About this blog: Purushwadi is a tribal village in Maharashtra where beautiful fireflies lit up the night sky, especially during monsoon. I visited here to attend the famed Purushwadi Fireflies Festival. I also stayed at one of the Purushwadi homestays and camped on the mountains. Located at 3 hours drive from Mumbai, Purushwadi is one of the best weekend gateways for monsoon hideouts! In this travel blog, I tell you stories from the distant village of Purushwadi, how I reached there from Mumbai by a local train and how I loved reconnecting with nature!
Reaching the village of Purushwadi, where thousands fireflies gleam and the famed fireflies festival beckons!
As the last remnants of urban life receded with a speeding Bombay local, I could feel my lungs feel with fresh air. In a short two hours ride from downtown Mumbai, I reached Kasara, the gateway to the Sahyadri mountain range. A vast terrain lies ahead with ripples of old mountain ranges.
True the terrain was hued in yellow ochre and sparsely grown bush adorned earth. The spiraling highway vanished fast behind the ancient hillocks, punctuated by rail tracks and pretty tunnels.
But then, I am told, at the advent of monsoon, a lush carpet forms over this vast land. Trees bloom in gorgeous fiery red flowers . New crops are sowed. Fringe villages make merry with fresh grown crops and more.

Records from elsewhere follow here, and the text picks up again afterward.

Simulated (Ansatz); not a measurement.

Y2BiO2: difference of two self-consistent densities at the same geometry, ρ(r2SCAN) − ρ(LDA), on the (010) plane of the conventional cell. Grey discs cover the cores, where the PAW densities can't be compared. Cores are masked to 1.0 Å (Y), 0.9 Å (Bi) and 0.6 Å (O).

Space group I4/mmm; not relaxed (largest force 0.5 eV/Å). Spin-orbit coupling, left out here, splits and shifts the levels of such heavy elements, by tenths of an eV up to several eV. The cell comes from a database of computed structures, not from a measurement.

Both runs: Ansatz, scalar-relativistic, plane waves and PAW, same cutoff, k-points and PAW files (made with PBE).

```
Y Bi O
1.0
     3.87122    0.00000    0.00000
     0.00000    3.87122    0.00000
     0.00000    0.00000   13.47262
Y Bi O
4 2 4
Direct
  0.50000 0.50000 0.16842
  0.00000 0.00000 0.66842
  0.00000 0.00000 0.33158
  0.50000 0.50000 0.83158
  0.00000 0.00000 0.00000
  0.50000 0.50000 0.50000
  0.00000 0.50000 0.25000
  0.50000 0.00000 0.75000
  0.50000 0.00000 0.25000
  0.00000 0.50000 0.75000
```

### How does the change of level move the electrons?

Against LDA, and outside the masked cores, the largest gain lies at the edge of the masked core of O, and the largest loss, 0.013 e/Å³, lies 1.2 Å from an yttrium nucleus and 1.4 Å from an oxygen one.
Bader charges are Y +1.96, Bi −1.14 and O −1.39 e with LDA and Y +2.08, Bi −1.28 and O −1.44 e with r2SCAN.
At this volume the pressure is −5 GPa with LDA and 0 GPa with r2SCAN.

Reaching Kasara station will make you overwhelmed with options to ply in and around Government buses ply to Nashik, the nearby big city. Plenty of makeshift vans will join in the competition. Battling the crowd, I went out and called up Santosh, my saviour, the driver who came to rescue with a tata sumo like vehicle.
A woman walks clad in a traditional Marathi dress at rural Maharashtra!
To much of my surprise, I discovered the van is amphibian. Many cycles of evolution have been practiced to change the back of the van be a broader, bigger place to accommodate men, luggage, at times chicken and goats (!) ! It is no doubt a sturdier version of our good old home-bred Sumo. Sooner, I will learn this is the only mode of transport for the population living in villages nearby. A short plight to Rajour, a nearby town, demands many people share a vehicle or spend a significant amount of money!
The Purushwadi Firefly Festival: a celebration with the least of human involvement
Grassroutes informed , the village of Purushwadi is famous for fireflies, Jonaki, as I have known them since childhood. Glimpses of worry-free days from childhood flashes in my mind. The nights of Kolkata rains, when I would tuck in the mosquito net after the late night show of the ghostly series Aahat, a bit scared with possibility a ghost watching me from the television box, dadu standing in the veranda and reassuring how ghosts don’t exits and a firefliy, amid all these, somehow escapes the worldly hurdles and make a little space in the upper corner of the net, the meek light on the beetle trying to remove fears from my mind… Dida would say not to touch it, “It will die, the light will go…”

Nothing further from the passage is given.